Phāea Blue
When you book Phāea Blue in Crete, Greece through our withIN by SLH partnership, your stay includes daily breakfast, room upgrades and a $150 hotel credit.
Exclusive Booking Perks
- $100 USD hotel credit per room, per stay redeemable only on-property for food
- Daily Continental breakfast for two guests.
- Room upgrade to the next room category (subject to availability at check-in).
- Early check-in (subject to availability).
- Late check-out (subject to availability).
- The following room categories now receive a $150 USD hotel credit per room, per stay
- Island Suite Sea View Private Heated Pool
- The Phaea Blue Villa
Location
Phāea Blue occupies the northeastern coast of Crete, where the island's mountainous spine meets the Sea of Crete in a series of sheltered coves and rocky headlands. The property sits near the village of Elounta, a quieter pocket of the island's northern shore that has drawn discreet visitors for decades without the density of Crete's busier resort corridors. This is the Mirabello Gulf, named for the "beautiful view" Venetian merchants noted when sailing past, and the water here glows in shades that shift from turquoise to deep cobalt depending on the hour and the wind.

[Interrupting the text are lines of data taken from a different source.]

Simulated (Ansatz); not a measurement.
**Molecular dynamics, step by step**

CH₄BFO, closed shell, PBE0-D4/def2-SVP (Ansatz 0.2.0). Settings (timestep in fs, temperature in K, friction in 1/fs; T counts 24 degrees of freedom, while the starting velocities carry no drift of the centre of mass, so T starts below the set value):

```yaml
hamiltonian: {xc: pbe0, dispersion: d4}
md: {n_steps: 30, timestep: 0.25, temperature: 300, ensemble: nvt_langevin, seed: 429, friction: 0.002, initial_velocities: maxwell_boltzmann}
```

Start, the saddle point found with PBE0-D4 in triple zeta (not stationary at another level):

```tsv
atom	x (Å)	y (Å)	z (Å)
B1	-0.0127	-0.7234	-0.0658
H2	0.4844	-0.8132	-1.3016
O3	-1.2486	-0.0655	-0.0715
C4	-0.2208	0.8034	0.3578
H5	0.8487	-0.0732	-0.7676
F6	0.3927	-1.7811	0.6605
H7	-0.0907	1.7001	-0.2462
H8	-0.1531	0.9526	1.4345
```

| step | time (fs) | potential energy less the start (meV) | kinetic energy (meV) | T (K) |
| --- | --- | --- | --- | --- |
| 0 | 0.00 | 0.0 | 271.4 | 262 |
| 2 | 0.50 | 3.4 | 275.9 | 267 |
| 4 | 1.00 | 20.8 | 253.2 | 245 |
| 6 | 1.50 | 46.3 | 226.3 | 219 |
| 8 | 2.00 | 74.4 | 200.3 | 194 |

Crete's history stretches back to the Minoan civilization, Europe's earliest advanced society, which flourished here from 2700 BC until the Mycenaean takeover. The island's scale (260 kilometres from west to east, 100 kilometres south of mainland Greece) gives it a geography more diverse than most Mediterranean islands: snow-capped peaks in winter, fertile plateaus, deep gorges, and a coastline that spans 1,046 kilometres. The newly inscribed Minoan Palatial Centres, a UNESCO site comprising six archaeological complexes, lie 76 kilometres west and offer vivid proof of Crete's ancient sophistication.
Heraklion's international airport is 50 kilometres southwest, about an hour by car along the coastal highway. Sitia's smaller airport sits 35 kilometres east, serving seasonal European routes. The drive to either threads through olive groves and stone villages where shepherds still move flocks along roadsides.
Plaka beach is one kilometre away, a crescent of coarse sand facing Spinalonga Island, the Venetian fortress-turned-leper colony whose story has made it one of Crete's most visited offshore sites. The beach at Schisma, just over three kilometres away, is quieter and backed by tamarisk trees. Kolokitha, reachable by boat from Marina Elounda (3.3 kilometres), offers pale sand and shallow water ideal for extended swimming. Book a sailing excursion from the marina to explore the gulf's hidden coves and the Oxia nature reserve (5.7 kilometres), where Cretan goats navigate cliffs above the water.
The Minoan Palatial Centres, 76 kilometres west, include Knossos, Phaistos, and four other sites that reveal the frescoed halls, storage magazines, and drainage systems of a civilization that traded across the Mediterranean three millennia ago. Closer to the property, the old town of Agios Nikolaos (11 kilometres) centres on a circular lake once thought bottomless, now ringed by cafés where locals gather for evening kafes and plates of dakos, the twice-baked barley rusk topped with tomato and feta. Start with mezze at the harbourfront tavernas: grilled octopus, Cretan graviera cheese, snails stewed in rosemary.
Summer on Crete's northern coast is hot and almost rainless. July and August see midday temperatures around 32°C, the light white and unrelenting, the water warm enough to swim at sunrise. The meltemi winds blow south across the Aegean in afternoon gusts that cool terraces and keep the air moving. September remains warm (highs near 29°C) with gentler light and fewer crowds; this is the best month for extended stays.
Spring arrives early. By April, wildflowers blanket the hillsides and temperatures reach the low twenties, ideal for walking the coastal paths and exploring archaeological sites before the heat sets in. May is warmer still, the island green from winter rains, the sea finally swimmable for most.
Winter is mild by northern European standards (highs around 15°C in December and January) but brings Crete's rainy season. The mountains inland sometimes hold snow, and the island takes on a quieter, more domestic rhythm. Locals harvest olives, and tavernas fill with island families rather than tourists.